The limestone bedrock in the region of the Sanhedrin Park is meleke of the Bina Formation, dating to the Turon Epoch. The meleke was preferred for quarrying, as well as for the preparation of masonry stones used in the monumental construction in Jerusalem, due to its coarse crystallized texture and relative softness. Running widthwise across the center of the quarry (L1013) was a natural fissure, generally aligned north–south (Fig. 3), which was a karstic void, created by a dissolution process, of the kind that is very common in the Bina Formation.
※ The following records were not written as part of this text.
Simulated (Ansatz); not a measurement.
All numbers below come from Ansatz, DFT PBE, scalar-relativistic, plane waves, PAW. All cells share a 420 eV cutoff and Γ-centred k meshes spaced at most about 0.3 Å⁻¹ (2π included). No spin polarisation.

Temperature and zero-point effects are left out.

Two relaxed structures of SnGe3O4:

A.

The remains of the quarry were preserved in close proximity to surface, which slopes from east to west (depth of the rock-cutting 2–5 m). Parts of the quarry were apparently exposed when modern construction had occurred in the area in the 1930s. Modern debris made its way into most of the quarrying pits and some of the pits were filled with debris up to the level of the original quarrying.
Several quarried units of various sizes (Loci 1011–1016), hewn as small ‘courtyard quarries’, were found at the site (Z. Safrai and A. Sasson, Quarrying and Quarries in the Land of Israel at the Time of the Mishnah and Talmud, 2001, pp. 4–5). The eastern part of the quarry was hewn to a depth of c. 2 m; it seems that once the quarrying of the hard limestone terminated, the quarrymen did not continue hewing the deeper soft limestone, but moved on to a new area. The two eastern courtyard quarries (Loci 1011, 1012; Fig. 4) were rectangular and surrounded by bedrock walls that remained dressed, straight and vertical after the quarried stones were extracted for construction. The rectangular Courtyard Quarry 1011 (4 × 5 m) was surrounded by four bedrock walls that formed a hewn courtyard (3 × 3 m). Four steps (height 0.17–0.39 m) were hewn in the northern wall (W 1031). Courtyard Quarry 1012 was smaller (3 × 4 m) and had a small rock-hewn courtyard (1.5 × 2.0 m). Based on the marks of rock-cuttings that remained in the area it appears that the hewn and dressed stones had various sizes (length 0.6–0.8 m up to 1.0 m, width 0.3–0.5 m, height 0.17–0.42 m). An iron quarrying chisel (Fig. 5:1) was found on one of the hewn steps (W 10314) in Courtyard Quarry 1012. A nail (Fig. 5:2) and a bent stake (Fig. 5:3) that may have been used in quarrying were found in nearby units Locus Nos. 1016, 10115. A bedrock-hewn corner, whose western and southern walls were exposed (L1017; 1.5 × 2.0 m) and its leveled bottom was at a depth of c. 0.4 m below surface, was discovered in the northeastern part of Quarry 1011. The corner seems to have been intentionally blocked with stones or stone collapse, but the limited excavation area precluded from ascertaining its nature. It is unclear if this was the corner of a building, a courtyard or a tomb, or part of the quarry.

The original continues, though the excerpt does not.